Schulhofer v. . R. R.

Plaintiff complains that he had shipped to him from Savannah, Ga., on 3 December, 1891, three horses, from Younglove Goodman, on the defendant's line of railroad; that the defendant, the Richmond and Danville Railroad Company, carelessly and willfully permitted the said stock to remain in an open stock car, exposed to the rain and wind and cold from Sunday evening till late in the morning of Monday, without notice to the plaintiff or his agent, and that by reason of such exposure and neglect one of the plaintiff's horses took sick and died, and that the plaintiff and consignor paid the freight on said *Page 693 stock, amounting to $34.25, to defendant's agent at Waynesville; also the feed of the stock while in transit. It was defendant's contract to deliver said stock in good condition; and by reason of defendant failing to comply with the contract, and on account of the neglect and by failing to properly care for and shelter said stock, the plaintiff has been greatly damaged, to-wit, $190.

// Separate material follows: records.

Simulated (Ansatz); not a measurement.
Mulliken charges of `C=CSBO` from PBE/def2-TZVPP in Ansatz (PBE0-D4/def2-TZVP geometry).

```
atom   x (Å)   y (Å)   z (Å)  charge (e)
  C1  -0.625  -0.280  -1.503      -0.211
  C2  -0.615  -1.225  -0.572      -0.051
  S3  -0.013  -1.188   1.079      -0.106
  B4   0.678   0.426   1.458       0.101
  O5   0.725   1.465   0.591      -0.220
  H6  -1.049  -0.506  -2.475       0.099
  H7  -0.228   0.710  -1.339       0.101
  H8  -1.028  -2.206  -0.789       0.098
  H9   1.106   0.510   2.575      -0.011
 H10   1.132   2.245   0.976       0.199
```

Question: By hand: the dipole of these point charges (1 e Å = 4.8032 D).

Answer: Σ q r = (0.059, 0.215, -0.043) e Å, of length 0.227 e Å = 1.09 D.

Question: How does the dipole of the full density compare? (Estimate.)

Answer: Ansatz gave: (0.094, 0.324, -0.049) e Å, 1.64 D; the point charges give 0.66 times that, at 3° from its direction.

The defendant demurred to the jurisdiction of this court, and (1097) said that if the stock described in this action were damaged, which defendant denied, it is in the nature of a tort and did not arise under contract. His Honor, being of opinion with the defendants, sustained the demurrer and gave judgment dismissing plaintiff's action, to which judgment plaintiff excepted and appealed. The cause of action could be sustained either for damages for breach of the contract of safe delivery or in tort for negligence. The plaintiff, having brought the action before a justice of the peace "for $190, due by contract," evidently elected to sue ex contractu. When the action can be fairly treated as based either on contract or in tort, the courts, in favor of jurisdiction, will sustain the election made by the plaintiff. Brittainv. Payne, ante, 989; Bowers v. R. R., 107 N.C. 721; Stokes v. Taylor,104 N.C. 394.

The judgment dismissing the action is

Reversed.

Cited: Sams v. Price, 119 N.C. 574; Parker v. Express Co., 132 N.C. 130;White v. Eley, 145 N.C. 36; Mitchem v. Pasour, 173 N.C. 488.